Early rise for the first ferry from nearby Kennacraig to Port Ellen on Islay. With most of the crossing made in the near dark, we saw very few birds until Islay was in sight. Black Guillemots, Common Guillemots, Shags and Eiders were bettered by a Great Northern Diver close to the boat as neared the port.
Settling in was a tricky affair with all those Barnacle Geese on the doorstep (especially as I knew there was a Richardson’s Canada Goose out there somewhere), and we were in the field swiftly after a quick brew and bite to eat. ‘Local’ birding around Loch Gruinart this afternoon gave us Whooper Swans, Pintail, Rock Doves and Greenshank.
In between showers we managed a quick walk around the Loch Ardnave where Raven and Chough fed near Rooks and Hooded Crows. A flock of a dozen Tufted Ducks accompanied several Goldeneye and 9 Whoopers on the loch and we could hear Twite but deteriorating weather prevented further exploration. Retracing our steps alongside Loch Gruinart and checking the Barnies for the small Canada Goose, we found we still had time to check the east side of the loch. Apart from a flock of 6 Ravens and 40 Linnet we saw very little so we headed into Bowmore for petrol (£1.42 / litre!) getting better views of Slavonian Grebe from the pier.

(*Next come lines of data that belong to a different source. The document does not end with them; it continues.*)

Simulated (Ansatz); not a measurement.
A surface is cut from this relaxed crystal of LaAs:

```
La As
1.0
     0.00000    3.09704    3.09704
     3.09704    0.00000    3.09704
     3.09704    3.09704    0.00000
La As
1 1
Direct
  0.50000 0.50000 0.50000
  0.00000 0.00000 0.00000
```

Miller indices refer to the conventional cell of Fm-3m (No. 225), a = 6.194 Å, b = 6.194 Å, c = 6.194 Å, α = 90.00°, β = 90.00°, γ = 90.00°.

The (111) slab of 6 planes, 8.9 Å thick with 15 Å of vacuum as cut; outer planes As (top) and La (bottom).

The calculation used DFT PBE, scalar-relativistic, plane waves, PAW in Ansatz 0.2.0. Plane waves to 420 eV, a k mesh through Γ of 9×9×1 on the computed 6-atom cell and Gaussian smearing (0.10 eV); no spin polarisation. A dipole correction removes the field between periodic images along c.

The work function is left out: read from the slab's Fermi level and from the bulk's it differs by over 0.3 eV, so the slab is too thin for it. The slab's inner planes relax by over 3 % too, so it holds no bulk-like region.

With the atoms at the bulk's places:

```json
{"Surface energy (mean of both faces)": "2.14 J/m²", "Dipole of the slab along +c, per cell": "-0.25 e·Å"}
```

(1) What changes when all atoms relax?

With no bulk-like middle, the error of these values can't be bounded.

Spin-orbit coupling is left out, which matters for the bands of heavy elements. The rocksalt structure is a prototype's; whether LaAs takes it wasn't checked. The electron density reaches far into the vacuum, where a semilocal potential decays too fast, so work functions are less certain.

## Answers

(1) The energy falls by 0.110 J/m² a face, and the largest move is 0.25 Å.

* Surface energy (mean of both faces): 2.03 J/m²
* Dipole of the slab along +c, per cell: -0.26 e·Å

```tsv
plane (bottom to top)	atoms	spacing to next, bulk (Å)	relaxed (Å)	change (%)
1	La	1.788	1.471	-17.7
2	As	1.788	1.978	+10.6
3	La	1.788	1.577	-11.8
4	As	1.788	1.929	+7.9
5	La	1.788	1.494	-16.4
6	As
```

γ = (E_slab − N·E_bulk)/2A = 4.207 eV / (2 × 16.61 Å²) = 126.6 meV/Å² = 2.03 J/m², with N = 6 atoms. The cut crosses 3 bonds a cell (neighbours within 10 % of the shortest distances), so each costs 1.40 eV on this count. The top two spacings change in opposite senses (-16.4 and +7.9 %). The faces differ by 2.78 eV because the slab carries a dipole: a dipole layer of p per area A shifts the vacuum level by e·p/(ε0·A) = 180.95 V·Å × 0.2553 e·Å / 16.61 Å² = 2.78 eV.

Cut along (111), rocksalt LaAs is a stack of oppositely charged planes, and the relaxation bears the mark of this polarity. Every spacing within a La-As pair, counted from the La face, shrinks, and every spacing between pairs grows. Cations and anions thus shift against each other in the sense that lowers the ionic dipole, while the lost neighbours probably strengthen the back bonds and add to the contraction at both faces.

Saturday, 19 February 2011
Big 10+ metre tide on the Ribble today covering most of the reserve at RSPB Heketh Out Marsh. Ringtail Hen Harrier, Marsh Harrier and a couple of Merlins on view from Karen's Viewpoint as the saltmarsh was flooded but as usual I became restless and walked towards Hundred End.
Dabbling ducks came onto the flooded saltmarsh with the tide, mostly Teal and a few Wigeon but 65 Pintail on the reserve is quite exceptional.
Located this Rock Pipit at the base of the seawall near Hundred End where another Water / Rock Pipit flew over calling.
This 'Shortie' was having a great time on the flooded marsh, picking off rodents at will alongside a Kestrel. A few Brown Hares could be seen escaping the incoming waters and a Stoat came close as I sat quietly watching the owl.
Inland fields are good for swans at the moment with 136 Whoopers and 34 Bewick's Swans and a Barn Owl hunting at 1.45 pm must be hungry.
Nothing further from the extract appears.